Sunday, May 10, 2009

The Dog Wars -- guns & dog bites

A person wrote me about gun control. It seemed good to her to keep guns out of the hands of people who might kill children. But that isn’t the issue. The issue is something very different.

The first concern is that one of the first things an authoritarian state does, historically, is remove guns from the hands of its citizens. Are we moving toward becoming an authoritarian state? There has always been a concern about that. Our founding fathers were worried about it and put restrictions on the Executive branch of government. Another balancing measure was to prevent government from taking the guns away from its citizens. They had the experience of Britain and other monarchies doing that and wanted to prevent that every happening in the US. Is that still a concern? Many on the right think so.
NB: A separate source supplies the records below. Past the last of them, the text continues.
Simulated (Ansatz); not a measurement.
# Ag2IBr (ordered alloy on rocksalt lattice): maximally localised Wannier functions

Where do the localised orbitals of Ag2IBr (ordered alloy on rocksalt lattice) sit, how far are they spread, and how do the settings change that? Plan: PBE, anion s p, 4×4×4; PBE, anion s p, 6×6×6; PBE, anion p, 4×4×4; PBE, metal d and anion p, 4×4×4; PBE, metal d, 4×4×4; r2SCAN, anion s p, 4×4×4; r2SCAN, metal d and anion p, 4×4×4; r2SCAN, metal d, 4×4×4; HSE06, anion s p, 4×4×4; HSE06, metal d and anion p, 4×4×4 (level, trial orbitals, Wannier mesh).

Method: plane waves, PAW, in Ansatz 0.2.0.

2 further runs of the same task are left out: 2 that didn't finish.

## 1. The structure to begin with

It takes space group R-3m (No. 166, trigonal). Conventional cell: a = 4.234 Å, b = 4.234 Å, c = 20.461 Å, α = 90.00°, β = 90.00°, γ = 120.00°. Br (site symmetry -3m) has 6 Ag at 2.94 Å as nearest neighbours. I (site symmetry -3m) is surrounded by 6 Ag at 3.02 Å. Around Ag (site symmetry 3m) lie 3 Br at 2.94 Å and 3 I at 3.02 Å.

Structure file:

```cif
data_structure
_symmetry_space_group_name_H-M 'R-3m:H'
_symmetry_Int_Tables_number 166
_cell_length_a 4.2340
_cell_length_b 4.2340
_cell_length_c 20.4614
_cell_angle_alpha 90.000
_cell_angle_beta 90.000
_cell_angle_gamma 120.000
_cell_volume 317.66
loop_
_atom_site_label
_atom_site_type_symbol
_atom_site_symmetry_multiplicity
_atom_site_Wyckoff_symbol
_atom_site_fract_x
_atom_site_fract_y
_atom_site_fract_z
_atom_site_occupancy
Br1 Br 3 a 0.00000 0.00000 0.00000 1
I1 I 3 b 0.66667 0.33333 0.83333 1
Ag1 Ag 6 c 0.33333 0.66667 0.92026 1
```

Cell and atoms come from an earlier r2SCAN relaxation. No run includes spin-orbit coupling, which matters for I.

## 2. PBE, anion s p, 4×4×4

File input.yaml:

To illustrate another aspect of this matter, years ago I was a rifle instructor in the Marine Corps. I had charge of the “unqualified detail” which consisted of Marines who failed to qualify their previous time out. Some of them had never qualified. As a coach I got all my shooters qualified, but in the process I learned something about each one. We coaches confided to each other that we hoped we never ended up living next door to some of those guys. They were not very trustworthy with guns. The public tests where a person had to show he was adept with guns before he got a license seemed a good thing to me because the focus was on the individual. The test determined ‘yes’ or ‘no’ about his qualifications to own a gun.

In a different realm, some individuals have committed crimes such that the courts have determined that they should never own a gun. I am very much in favor of preventing these people from owning guns.

But the American gun laws have a different focus. They seek to prevent all people from having guns. Oh yes, I know that the current bills don’t address all people, but they tried that, to get a national gun law through congress and that failed; so they are nickel and diming the public in hopes of achieving he same result. Gun bill after gun bill is being proposed throughout the nation and many are making it into law.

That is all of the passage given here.